On September 13, 1957 Reinhold Alfred Edquist died. I was there and saw it happen, suddenly. As I sat at the kitchen counter, I watched my grandfather walk into the bathroom and collapse in front of a door that led to the attic. I remember his eyes wide open in a death stare as he lay on the floor. I was three and a half years old and this is my only certain memory of the man others called Swede. He was 55 years old. I never got to know him.
Growing up, my grandmother would tell me stories. I learned Swede liked hunting and fishing, and a cabin in northern Wisconsin at Rhinelander was an important sanctuary for him and other family members. In my youth, I would visit the cabin a couple times, no longer owned by the family. And it was here I found a piece of his spirit.
The old cabin became part of Vandermoon’s Rustic Resort. A collection of three vertical log structures, a main residence, two outhouses, and a pump house. Millie, the widow of my grandmother’s brother, and her husband Clarence, now owned and operated the old fishing camp which sat in a back cove off the Wisconsin River.
Aunt Millie was a short, round lady with a raspy voice and laugh, a product of too many cigarettes. She also became my fishing partner. After supper, we would meet at the old dock and load our gear into one of the wooden row boats. Wearing a straw hat, she would step down into the boat, awkwardly maneuvering to the back through the poles and seat cushions. I would take position in the center for rowing duties. On those evenings, we would fish until dark. I would cast for bass and pike and Millie with her long cane pole, would pull bluegills, perch, and bullheads from around the lily pads. And when we fished, we talked and she would tell stories about Swede’s love for Rhinelander, the cabin, and his exploits as a fisherman.

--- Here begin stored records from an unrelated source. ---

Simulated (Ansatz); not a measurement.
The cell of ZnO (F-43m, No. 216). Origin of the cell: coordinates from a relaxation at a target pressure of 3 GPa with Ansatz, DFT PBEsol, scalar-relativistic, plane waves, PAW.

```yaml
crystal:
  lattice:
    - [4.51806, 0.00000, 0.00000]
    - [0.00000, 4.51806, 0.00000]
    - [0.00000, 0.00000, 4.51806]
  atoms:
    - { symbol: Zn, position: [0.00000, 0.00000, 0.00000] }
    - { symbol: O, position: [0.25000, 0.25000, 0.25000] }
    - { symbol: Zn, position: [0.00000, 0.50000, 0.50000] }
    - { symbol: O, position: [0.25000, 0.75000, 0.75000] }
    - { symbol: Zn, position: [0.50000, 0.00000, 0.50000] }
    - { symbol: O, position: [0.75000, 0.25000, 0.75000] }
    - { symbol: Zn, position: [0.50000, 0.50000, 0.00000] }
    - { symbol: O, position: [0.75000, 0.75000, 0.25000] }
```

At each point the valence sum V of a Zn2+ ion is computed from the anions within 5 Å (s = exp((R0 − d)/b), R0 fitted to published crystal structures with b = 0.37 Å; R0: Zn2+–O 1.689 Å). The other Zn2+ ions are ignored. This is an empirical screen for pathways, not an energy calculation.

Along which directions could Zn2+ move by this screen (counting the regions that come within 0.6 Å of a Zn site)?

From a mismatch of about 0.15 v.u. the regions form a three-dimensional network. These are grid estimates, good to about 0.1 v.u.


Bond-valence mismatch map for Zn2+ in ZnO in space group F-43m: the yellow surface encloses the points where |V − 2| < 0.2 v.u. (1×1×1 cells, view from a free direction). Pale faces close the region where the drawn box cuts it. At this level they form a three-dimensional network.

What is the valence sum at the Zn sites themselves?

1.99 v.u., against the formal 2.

During the day, enriched by those stories, I explored every inch of that small camp. I would sit in Swede’s wooden, round bottom row boat wondering if the leak could be fixed. I walked his footsteps around the cabin. I stood on the old wooden dock where he likely stood for a morning smoke, looking for a reason not to fish and finding none. I stood in the old pump house and gripped the same pump handle he did, working it to fill a granite ware pail with water for cabin use. And took in the same scent of nearby white pines as he once did. A smell that still provokes emotion inside me.
Ten years past his death, I started to realize the loss of a man I did not know and through the eyes and curiosity of a young boy, began to build my own memories. As decades passed, I assembled a few more stories and relics. The passing of my grandmother would mean coming into possession of an old wooden whatnot box and cribbage board, both handmade by Swede. I still have a few pictures, a hunting knife, and a couple old tools.
Later, my mother would pass along two more important artifacts further painting a picture of Reinhold and his passion for hunting and fishing. The first is a picture of him at the cabin in Rhinelander, wearing camp attire and standing next to a wood pile, his catch of the day on display. The picture is a rich example of the times and it sits on my desk where I see it every day. The second artifact is a pair of Migratory Bird Hunting Stamps from 1935 and 1936, his signature across the front. Evidence that Swede was a waterfowl hunter, something I had never heard mentioned in any of the stories. The degree to which he hunted waterfowl is unknown to me, but it is nice to know this activity may have been another piece of this man’s life and a common but unrealized connection between the two of us. So, other than a few more stories and artifacts, that’s all there is of our acquaintance.
When it comes to life and living, they say you should just play the hand you’re dealt, and that’s what I’ve done. I didn’t have many mentors, just a few distant role models and second-hand stories. Mostly on my own initiative, I became a lifelong angler and hunter and later would choose wildlife conservation as a career. I know these achievements in some small ways were born at a tiny spot off the Wisconsin River in Rhinelander. And as his grandson, I think Swede would’ve been proud. But I can’t help to think if I could’ve shared time in the old row boat with him, the smell of white pines in the air and fishing poles in hand, the stories would’ve been better, the memories real, and we both would’ve been a better people for it.